May 23, 2017
Source: Richard Annerquaye Abbey/thebftonline.com/Ghana
The Monetary Policy Committee of the Bank of Ghana has reduced its policy rate by 100 basis points to 22.5 percent, in what was the first MPC meeting chaired by the new Bank of Ghana (BoG) governor, Dr. Ernest Addison.
The Monetary Policy Rate (MPR) is a monetary policy tool of the BoG and it is the rate at which commercial banks can borrow from the central bank.
It communicates the monetary policy stance of government, influence money supply and also guide market interest rates.
Dr. Addison, speaking at a news conference in Accra, said that although inflation rose marginally in April to 13 percent from 12.8 percent in March, inflation expectations have broadly trended downwards.
According to him, the process to fetter inflation was supported by the bank’s tight monetary stance as well as stability in the exchange rate regime.
The bank insists that its forecast horizon for inflation remains unchanged and inflation is expected to trend downwards the medium target of 8±2 next year.
“With a stable outlook for exchange rate movements and return to the path of fiscal consolidation, headline inflation is expected to trend towards the medium-term term target in 2018, barring any unanticipated shocks.

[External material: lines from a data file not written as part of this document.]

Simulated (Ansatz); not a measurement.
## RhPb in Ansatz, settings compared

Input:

The 2017 budget, according to Dr. Addison, indicates a return to the path of fiscal consolidation. With government forecasting a reduction in budget deficit from about 9 percent to about 6 percent, the governor argued that such reduction is expected to foster more stable macro-economic condition, adding that that rigorous implementation of the budget will therefore be critical to the outlook.
Given these considerations, the Committee judged that the downside risks to growth outweigh the upside risks to inflation in the outlook, and therefore decided to reduce the policy rate by 00 basis points,” he explained.
Outlook, risks, debt and more
The Monetary Policy Committee (MPC) noted that the pace of economic activity has picked up, driven mainly by growth in private sector credit, improved business sentiments and easing credit stance.
Furthermore, increased oil production from both Jubilee and TEN fields and the coming on stream of further activity in the oil and gas sector from the Sankofa GyenyameNtomme (SGN) fields by the third quarter should give added impetus to overall growth prospects.
According to the bank, there is evidence to suggest that the economic imbalances that existed at the end of 2016 are giving way to stronger fundamentals with economic activity expected to pick up strongly in the period ahead, albeit below potential.
The bank also noted that developments in the external sector point to significant recovery in exports over the first four months of 2017, on the back of increased production volumes and prices of gold and crude oil.
This, together with lower imports, resulted in a trade surplus estimated at 2.5 percent of GDP, compared to a deficit of 2.2 percent recorded in same period of last year.
Also, the volatility in the foreign exchange market observed at the last MPC meeting has eased significantly, supported by improved foreign exchange liquidity conditions and the outturn in the trade balance, with a more positive outlook based on significant expected inflows.
Cumulatively, the local currency has depreciated by 1 percent against the US dollar as at May 18, 2017.
The stock of domestic debt which was GH¢53.4 billion, 31.9% of GDP, at the end of 2016 increased to GH¢55.2 billion, 27.2% of GDP, at the end of March 2017. The external debt also increased from GH¢69.2 billion, 41.3% of GDP, at the end of December 2016 to GH¢71.9 billion, 35.3% of GDP.
This brings the total public debt at the end of March 2017 to GH¢127.1 billion, 62.5% of GDP, up from GH¢122.6 billion, 73.3% of GDP, at end 2016.